IN the era of liberalization and globalization, workers are fragmented into different sections; there are some permanent workers on high wage islands working in MNCs, big corporate houses and in public sector, while at the same time there are poorly paid, totally unprotected contract and casual workers. This section of permanent workers is progressively declining while workers with not even minimum wages are increasing manifold. Some MNCs have learnt the lesson and found a route to bye-pass even the constricted and convoluted existing labour laws by employing workers in the name of trainees only for 6-8 months period. Every establishment now simultaneously employs permanent workers, contract workers, trainees and apprentices, daily wagers and casual workers with only the permanent workers having any semblance of wage, job and social security. Even this is not guaranteed to these permanent workers especially in sectors without any trade union presence such as the garment sector for instance. Workers are denied job security, wage security and with new laws in place, the barest minimum social security of ESI, PF too. According to new laws, ESI and PF have become optional and the companies are legally free to obtain some namesake insurance and get away with it. The government is coming up with the concept of ‘regular’ employment in place of ‘permanent’ employment which can be taken care of by legalizing ‘Fixed term Employment’.

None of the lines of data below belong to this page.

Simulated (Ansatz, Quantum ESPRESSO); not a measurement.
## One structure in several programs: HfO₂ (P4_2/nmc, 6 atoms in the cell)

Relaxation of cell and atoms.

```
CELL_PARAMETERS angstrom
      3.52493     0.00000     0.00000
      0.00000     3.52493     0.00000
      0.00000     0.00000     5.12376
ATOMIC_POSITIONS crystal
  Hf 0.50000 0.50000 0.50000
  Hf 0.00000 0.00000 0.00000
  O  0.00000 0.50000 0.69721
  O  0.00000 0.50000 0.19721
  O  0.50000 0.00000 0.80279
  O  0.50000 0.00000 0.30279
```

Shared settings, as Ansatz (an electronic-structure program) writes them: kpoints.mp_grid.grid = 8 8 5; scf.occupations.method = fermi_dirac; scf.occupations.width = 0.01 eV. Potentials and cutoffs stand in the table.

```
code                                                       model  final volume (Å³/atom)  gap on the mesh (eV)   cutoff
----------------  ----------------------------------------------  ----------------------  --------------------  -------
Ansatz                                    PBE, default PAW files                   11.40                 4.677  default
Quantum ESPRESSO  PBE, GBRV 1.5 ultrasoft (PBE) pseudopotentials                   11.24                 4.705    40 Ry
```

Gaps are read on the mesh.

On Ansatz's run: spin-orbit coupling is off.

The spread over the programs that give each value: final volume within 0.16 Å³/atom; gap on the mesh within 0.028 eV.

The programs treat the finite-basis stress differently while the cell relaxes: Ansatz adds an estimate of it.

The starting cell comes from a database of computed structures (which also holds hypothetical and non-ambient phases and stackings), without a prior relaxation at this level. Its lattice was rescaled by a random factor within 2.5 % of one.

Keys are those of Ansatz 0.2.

The Modi-led BJP government is now toying with the idea of getting rid of the mandatory obligations of minimum wage and introduce a concept of ‘Floor Wages’ which is almost equivalent to Rs. 4500 – 5000. Thus, the concept of ‘minimum wages’, which is any way nothing but starvation wages in real sense, is also being replaced by so-called uniform ‘national wages’. or Floor wages. Please note that it is not Rs. 18,000/- as hyped by rumour mongering fake news media. 8 hour work day is denied and the 12 hour work day has already come to stay in most of the private sector companies.

New amendments suggest that contract workers cannot claim ‘Same pay for Same Work’ and rather, they can only claim minimum wages in the state. Hire and Fire is the norm. Contract labour system is being relegated to a second position with a system of apprenticeship and trainees, where payment of minimum wages is not mandatory, is being pushed to overwhelm the employment pattern. To raise number of apprentices from the level of 3 lakhs to 30 lakhs in next three years is the perceived action plan of the government.

Almost 75 percent of the companies are going out of the purview of labour laws with an amendment of the condition to seek government permission for retrenchment and closure from 100 to 300. If you raise any hue and cry against removing the condition of taking permission for retrenchment for companies employing more than 300, then the nomenclature of companies established within 5 years and having operating capital less than Rs. 25 crores, is stated as ‘Start ups’ to keep them out of the ambit of any labour laws.

The procedure for forming trade unions is being made cumbersome and registrations of general workers’ unions are already being denied. Workers’ fundamental ‘Right to Strike’ is also being snatched away in various forms. All these existing laws were enacted only after huge sacrifices and militant strikes by the working class. In such a context, the working class movement today is compelled to take up centuries old demand of 8 hour work day and trade union rights. Building a resistance movement against anti-worker, pro-corporate amendments have become our major task today and we should prepare ourselves to make the working class fight back. The working class has to prepare itself not for its own freedom but also the freedom of all people and for the right to dissent and resist. It is possible only through militant struggles against corporate, communal, manuvadi fascism.

Changes in land acquisition laws to facilitate corporate land grab, and pro-employer reform of labour laws are the foremost agenda of Modi government today. Even well before consolidation of 44 central laws into 4 codes, namely on Wages, Industrial relations, Social Security and on Safety and Service conditions, the codes are becoming redundant with the proposal of 3-Year (2017-18 to 2019-2020) Action Agenda by NITI Aayog. The Action Plan has not minced words in saying that codification of laws into 4 is not sufficient unless they are backed by rapid reforms in labour laws. In effect, now, the major issue is informalisation of the formal and disorganization of the organized. The idea is to make the formal working class sector much more informal so that existing formal labour can be forced to compete with the informal. In the name of rectifying the situation of ‘low productivity and low wage employments’, the government is pushing high wage workers also to low wages.

It is not SEZs (Special Economic Zones) of hundreds of acres that are exempted from labour laws any more. Instead, declare the entire eastern and western coasts of thousands and thousands of acres as CEZs (Coastal Employment Zones), declare industrial and freight corridors and make labour laws redundant for lakhs of workers. This is the proposed strategy of the present Modi-led BJP government.

Liberalisation of Labour market to make it consistent with liberalization of economic policies has been a long pending agenda, yet previous governments were hesitant to touch this. With increasing pressures from IMF and other transnational institutions, imperialist dictates and with the assumption of central power by corporate communal manuvadi fascists, the agenda of market-driven labour conditions and anti-worker reforms has come to the fore. Even MNREGA is being dismantled to allow abundant supply of labour force in cities so that prices of labour power can be depressed to the lowest. Affordable housing and other such schemes are only to provide a cushioning effect to the impending crisis. Abundant supply of labour to depress price of labour, in turn to reap super profits, is the strategy being perceived by the government now.